Asking if the other party is in agreement
After laying down the agenda, it is best to ask if the other party is in agreement. This shows your consideration on your counterpart and helps you to confirm whether there is something more to include in the discussion. Some of the questions you can use are listed below.
- “How do our objectives compare to yours?”
- “Is it acceptable to you?”
- “Is there anything you’d like to add?”
After formally setting up the agenda, the next phase is delivering a value proposition. This has to be presented in an effective way to increase the chances of your success. To introduce your proposal you may use the following phrases below.
- “We’d like to propose that…”
- “Concerning your proposal, our basic position is…”
- “We’ve got several options…”
Effective questioning for proposals
To better understand what is being proposed, you would have to get further information. This will help you to identify possible opportunities and repercussions, uncover the needs and find alternative options that you can use when making a decision. Some of the questions you can use when asking further details are listed below.
- “What are your views on…?”
- “How do you feel about…?”
- “Could you be more specific?”
- “Would you like to suggest a course of action for…?”
Responding to suggestions
At some points in the negotiation, you would have to provide suggestions and solutions to the proposal that have been presented. This is especially needed when a deadlock has been reached to avoid being stuck. When providing your suggestion, here are some phrases you can use:
- “Considering that I would like to suggest…”
- “Now that you mentioned it…”
- “Maybe it would be better to…”
- “Perhaps a better idea would be…”
- “I’d like to make an alternative offer. I propose that…”
- “From where we stand, a better solution might be…”
After introducing your suggestion, it is best to justify it by supporting it with good arguments. If the arguments are sound and make sense for both parties, it will possibly be the option that can be taken. You may use the following phrases below to present your reasons.
- “One of the key reasons for this is…”
- “This is because…”
- “I am basing my solution on three ideas/points/reasons: first,… second,… lastly..”

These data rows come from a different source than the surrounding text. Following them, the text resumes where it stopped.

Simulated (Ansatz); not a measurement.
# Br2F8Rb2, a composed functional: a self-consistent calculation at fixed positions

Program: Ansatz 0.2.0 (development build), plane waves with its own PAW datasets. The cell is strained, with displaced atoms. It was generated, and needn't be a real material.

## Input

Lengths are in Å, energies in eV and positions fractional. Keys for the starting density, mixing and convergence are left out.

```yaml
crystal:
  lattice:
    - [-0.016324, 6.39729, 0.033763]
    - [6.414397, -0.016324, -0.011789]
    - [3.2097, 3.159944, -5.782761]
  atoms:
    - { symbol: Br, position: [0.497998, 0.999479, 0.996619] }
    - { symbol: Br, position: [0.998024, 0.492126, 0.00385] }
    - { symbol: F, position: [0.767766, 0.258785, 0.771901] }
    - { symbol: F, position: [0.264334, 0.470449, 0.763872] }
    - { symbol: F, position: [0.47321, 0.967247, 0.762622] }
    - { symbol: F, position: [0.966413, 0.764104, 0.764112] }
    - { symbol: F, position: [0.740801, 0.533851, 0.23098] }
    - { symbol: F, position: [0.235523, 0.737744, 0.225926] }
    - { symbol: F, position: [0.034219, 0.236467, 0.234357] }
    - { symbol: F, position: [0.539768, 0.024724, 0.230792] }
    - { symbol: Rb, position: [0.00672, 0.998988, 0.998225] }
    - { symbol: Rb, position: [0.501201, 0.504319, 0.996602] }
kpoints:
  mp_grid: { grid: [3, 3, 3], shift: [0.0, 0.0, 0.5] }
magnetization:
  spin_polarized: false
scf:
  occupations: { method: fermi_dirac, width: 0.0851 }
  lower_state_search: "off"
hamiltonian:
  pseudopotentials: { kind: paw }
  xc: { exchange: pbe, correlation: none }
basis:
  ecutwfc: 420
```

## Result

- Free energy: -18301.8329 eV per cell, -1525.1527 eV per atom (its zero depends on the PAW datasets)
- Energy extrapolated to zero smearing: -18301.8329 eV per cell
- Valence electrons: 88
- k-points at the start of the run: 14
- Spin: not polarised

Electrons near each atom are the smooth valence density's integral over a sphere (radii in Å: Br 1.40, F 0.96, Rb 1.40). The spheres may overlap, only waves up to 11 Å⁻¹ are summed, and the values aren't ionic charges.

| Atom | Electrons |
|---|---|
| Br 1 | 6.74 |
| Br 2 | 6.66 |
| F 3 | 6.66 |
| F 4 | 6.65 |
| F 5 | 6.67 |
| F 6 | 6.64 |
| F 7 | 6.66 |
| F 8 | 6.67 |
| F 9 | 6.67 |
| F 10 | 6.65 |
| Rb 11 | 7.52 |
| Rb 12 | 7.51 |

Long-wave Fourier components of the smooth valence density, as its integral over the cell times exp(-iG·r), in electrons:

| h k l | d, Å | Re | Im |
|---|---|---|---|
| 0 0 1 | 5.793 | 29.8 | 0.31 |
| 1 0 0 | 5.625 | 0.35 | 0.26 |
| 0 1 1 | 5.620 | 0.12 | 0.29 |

Conveying your priorities at certain points of the discussion will help in making the other party understand your target. Knowing what aspect you give importance to the most will enable them to consider your preferences and needs. This will help you to come up with an agreement that works best for both of you. You may express your clear goals by using the following phrases:
- “We might like to…”
- “Our main priority is…”
- “Our intention is…”
- “The most important issue for us is…”
To avoid taking the negotiation in the wrong direction, it is best to ask for clarification on the spot when a detail presented seems ambiguous or vague to you. Use any of the phrases below to clarify a detail.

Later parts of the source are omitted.